For 2 Servings, you’ll need
The Sweet & Punchy Salad
1 Tbsp White Balsamic Vinegar
½ Lemon, Juice and Zest
1 Tsp Honey – to balance out the zingy dressing, taste-test it after marinading the cheese to see if more honey is needed.
Fleur de Sel, freshly ground Pepper
1 heaped Tsp Honey Mustard or Grainy Mustard
1 Tbsp Grapeseed Oil
200g Gruyère or Harzer – if you’re going with the Harzer, here’s a storage tip for the cold months: Three words. Tupperware. Windowsill. Outside.
200g Lamb’s Lettuce, thoroughly cleaned
2 Kaki or 4 Sharon
1) Add the vinegar, honey, lemon juice and zest as well as the mustard and a generous crack of black pepper to a small bowl and add the oil in a steady stream while whisking it all together. Keep whisking until the dressing turns smooth and silky.
2) Cut whichever cheese you’ve picked into very thin slices and spread them out in a deep dish.
3) Brush the slices with your mustard’y dressing, flip them over and dab the other side with it as well.
4) Cover the plate with clingfilm and leave the slices to marinate for 1 hr. This takes quite an edge off of the cheesy punch, by the way – I’m not sure, why, actually. You’d expect a sharp cheese including its aggressive odour to be intensified by vinegar, but for some reason Harzer turns a bit more mellow in that kind of environment.
5) Re-check your lamb’s lettuce for stray dirt and odd bits, then arrange the leaves on 2 plates or 1 serving platter.
6) Remove the top, leafy part of the kaki with a sharp knife. Use a veggie peeler to shave the oddly plastic-like skin off of the fruit.
7) Cut the kakis into quarters and remove the cores – they are, in fact, edible, but they can be on the slightly bitter side of things depending on the ripeness of the fruit. Give them a try, if you’d like, before deciding whether to keep them in or cut them out.
8) Cut the kaki quarters into thin segments or bite-sized bits and arrange them on the lettuce leaves.
9) Top the portions off with the marinated cheese slices.

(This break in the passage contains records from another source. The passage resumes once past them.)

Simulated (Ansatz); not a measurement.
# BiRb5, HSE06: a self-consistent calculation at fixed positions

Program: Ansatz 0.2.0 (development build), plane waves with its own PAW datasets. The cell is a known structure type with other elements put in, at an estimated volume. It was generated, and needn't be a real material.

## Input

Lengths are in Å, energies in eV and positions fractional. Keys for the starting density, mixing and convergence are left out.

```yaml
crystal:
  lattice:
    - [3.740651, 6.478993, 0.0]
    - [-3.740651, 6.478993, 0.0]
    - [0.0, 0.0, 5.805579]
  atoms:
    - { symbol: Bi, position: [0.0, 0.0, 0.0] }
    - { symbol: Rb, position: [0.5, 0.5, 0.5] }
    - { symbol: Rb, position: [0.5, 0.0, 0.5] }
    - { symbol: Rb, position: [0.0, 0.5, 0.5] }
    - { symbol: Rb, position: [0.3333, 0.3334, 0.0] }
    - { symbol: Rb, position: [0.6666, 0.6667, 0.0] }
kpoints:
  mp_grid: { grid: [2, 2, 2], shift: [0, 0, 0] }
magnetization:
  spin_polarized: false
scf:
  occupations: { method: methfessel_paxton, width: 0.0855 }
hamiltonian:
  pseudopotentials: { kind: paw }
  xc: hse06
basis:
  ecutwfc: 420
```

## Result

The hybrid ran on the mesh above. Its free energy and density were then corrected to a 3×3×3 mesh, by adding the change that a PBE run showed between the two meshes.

10) Drizzle the lot with the remaining dressing and leave it to rest for around 10 mins.
11) Give each serving a sprinkle of Fleur de Sel flakes right before serving.
Oh and… I just wanted to put in another good word for the underrated, underestimated, humble Harzer… Give it a chance~! It can be so much better than it’s reputation – if paired right!